It’s easy to love when you have love around.
Bart and I don’t have children. Don’t get me wrong, saying… kids are not for us. For more than one reason. Most important one is the fact that we never dreamed about a big family. Neither Bart, nor I. Second big reason is my illness. Bart is 44, I am 41. Sometimes I wonder how come we do not desire having kids. But we just don’t. However, I assure you this: every child looooves Bart. The reason? No idea! In the supermarket children are smiling at him, waving at him, they talk to him. It’s funny sometimes. They smile at me too, but I taste there is more connection with my husband. That is beautiful because we generous care about them. We enjoy having them around, just… not the whole time 😉
Our friends children are in our hearts too. Every time Tamara, a friend of mine, tells they are ill, or not so happy for a reason, my heart breaks. Tha’s what friendship is all about, I suppose. Sympathy that we have for each other.

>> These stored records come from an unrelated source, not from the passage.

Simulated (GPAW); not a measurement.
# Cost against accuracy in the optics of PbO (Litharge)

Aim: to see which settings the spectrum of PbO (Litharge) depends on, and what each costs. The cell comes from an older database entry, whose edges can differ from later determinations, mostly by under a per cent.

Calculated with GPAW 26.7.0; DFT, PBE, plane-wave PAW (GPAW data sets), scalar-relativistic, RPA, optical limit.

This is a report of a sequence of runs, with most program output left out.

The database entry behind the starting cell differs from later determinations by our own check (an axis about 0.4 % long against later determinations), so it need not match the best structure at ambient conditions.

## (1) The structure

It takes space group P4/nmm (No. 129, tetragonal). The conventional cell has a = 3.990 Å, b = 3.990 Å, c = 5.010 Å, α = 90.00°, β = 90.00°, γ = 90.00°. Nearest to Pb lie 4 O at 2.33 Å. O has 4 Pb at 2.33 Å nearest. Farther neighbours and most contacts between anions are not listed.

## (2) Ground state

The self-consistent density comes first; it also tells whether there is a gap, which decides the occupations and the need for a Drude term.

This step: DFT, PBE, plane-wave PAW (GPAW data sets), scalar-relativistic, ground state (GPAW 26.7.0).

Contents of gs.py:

And yet, I am a mam! Mother of a 4-legged beautiful dog, Viva. I have hard times calling myself her boss. I’m nobody’s boss. I am not an owner of her either. I have her, like you have your children, you don’t own them. So… in that case, I just call myself Viva’s mam. I will never know how it feels to have my own children and that’s ok. If I see loving, caring, beautiful families around me, I am chuffed too. If I see a dog and his… eum… mam or dad looking at each other full of understanding, I am a happy, very happy women too.
Lets don’t judge each other about our lives. We make our own choices. Let’s be tolerant and understanding. I know from my own experience it can be challenging… but you know what? I’m up to that challenge! Are you?